Times Receives Pulitzer Prize -- Alaska Spill Stories, Oil Tanker Series Win Reporting Honors

The Seattle Times today won the Pulitzer Prize for national reporting for its coverage of last year's Alaska oil spill and a series on oil-tanker safety.

The Pulitzer, announced at noon PDT, was specifically awarded in the names of reporters Ross Anderson, Bill Dietrich, Mary Ann Gwinn and Eric Nalder. Dozens of Times staffers were involved in the coverage, which began immediately after the Exxon Valdez spilled 11 million gallons of crude oil into Alaska's Prince William Sound March 24, 1989.

Over the next nine months, The Times ran hundreds of stories, photos and graphics on the spill, its aftermath and its implications for the Northwest.

The Times newsroom erupted in shouts and cheers today as the word came from The Associated Press. Dozens of staffers had huddled around video display terminals for 10 agonizing minutes as the awards were announced one at a time.

Bottles of champagne surfaced, and before long the reporters and various editors were soaked.
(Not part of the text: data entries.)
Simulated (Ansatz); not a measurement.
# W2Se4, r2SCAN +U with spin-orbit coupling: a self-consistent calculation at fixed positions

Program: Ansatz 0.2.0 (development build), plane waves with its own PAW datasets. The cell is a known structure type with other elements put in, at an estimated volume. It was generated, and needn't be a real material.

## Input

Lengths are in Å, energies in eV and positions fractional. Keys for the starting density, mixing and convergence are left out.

Gwinn, one of the reporters honored, said, ``An incredible amount of emotional energy went into this. We all love this area and it was our story. It was the worst thing that could have happened to our area, and we felt a commitment to tell the story.''

Dietrich shared credit with the rest of the staff.

``When I was up there I didn't know what was going on,'' Dietrich said of the newspaper's effort. ``But when I got back and saw all the various staffers who had something in the paper I thought it was really impressive.

``I hope you all feel this is your Pulitzer.''

Times Executive Editor Mike Fancher said: ``This is a thrilling moment for The Seattle Times and the staff members who covered the Alaska oil spill. We felt our coverage served readers well by going beyond the basics of what had happened and what was being done about it. This award adds an extra measure of pride for all of us.

``The accident occurred 1,500 miles from Seattle, but we regarded it as a local story because the Puget Sound area has deep historical, cultural and economic ties to Alaska.

``Our wish would be that the reporting we did will help prevent such disasters in the future.''

David Boardman, the assistant city editor who directed the project, said he had ``never seen anybody work harder and with more emotional energy'' than Anderson, Dietrich, Gwinn and Nalder had on these stories.

In awarding the prize, the Pulitzer judges combined two Times entries in the national-reporting category: one, in the names of Anderson, Dietrich and Gwinn, for overall coverage of the spill, and the other for Nalder's series on the dangers of transporting oil by tanker.

Boardman said that although the Pulitzer rules specified only three staff members could be named in each contest entry, the prize ``truly was won by the

entire newspaper.''

He specifically cited several people who played key roles: Rick Zahler, Kathy Andrisevic and Ginny Merdes, who helped with the story editing; reporters Jack Broom, Susan Gilmore, James Lalonde, Peter Lewis, David Schaefer and Jim Simon; photographers Craig Fujii, Greg Gilbert and Harley Soltes; graphic artists Christine Cox, Celeste Ericsson, Randee Fox, James McFarlane, Greg Rasa and Marian Wachter; photo editors Fred Nelson, Dean Rutz and Gary Settle; and copy editors Roger Kuechler.

The Pulitzer is the fifth won by The Seattle Times. The last, in the category of feature writing, was awarded in 1984 to reporter Peter Rinearson for ``Making It Fly,'' a series on the birth of the 757 jet airliner.

Earlier Times Pulitzers were won by Paul Henderson, Jerry Gay and Ed Guthman.

Henderson won for local investigative reporting in 1982 for a series of stories that kept a man from being sent to prison for a rape he didn't commit.

Gay won for spot-news photography in 1975 for a photo of four exhausted firefighters.

Guthman received his Pulitzer for national reporting in 1950 for a series that cleared a University of Washington professor of charges that he was a communist.

The only other Washington state newspaper ever to receive a Pulitzer Prize was the Longview Daily News, which won in 1981 for its coverage of the Mount St. Helens eruption.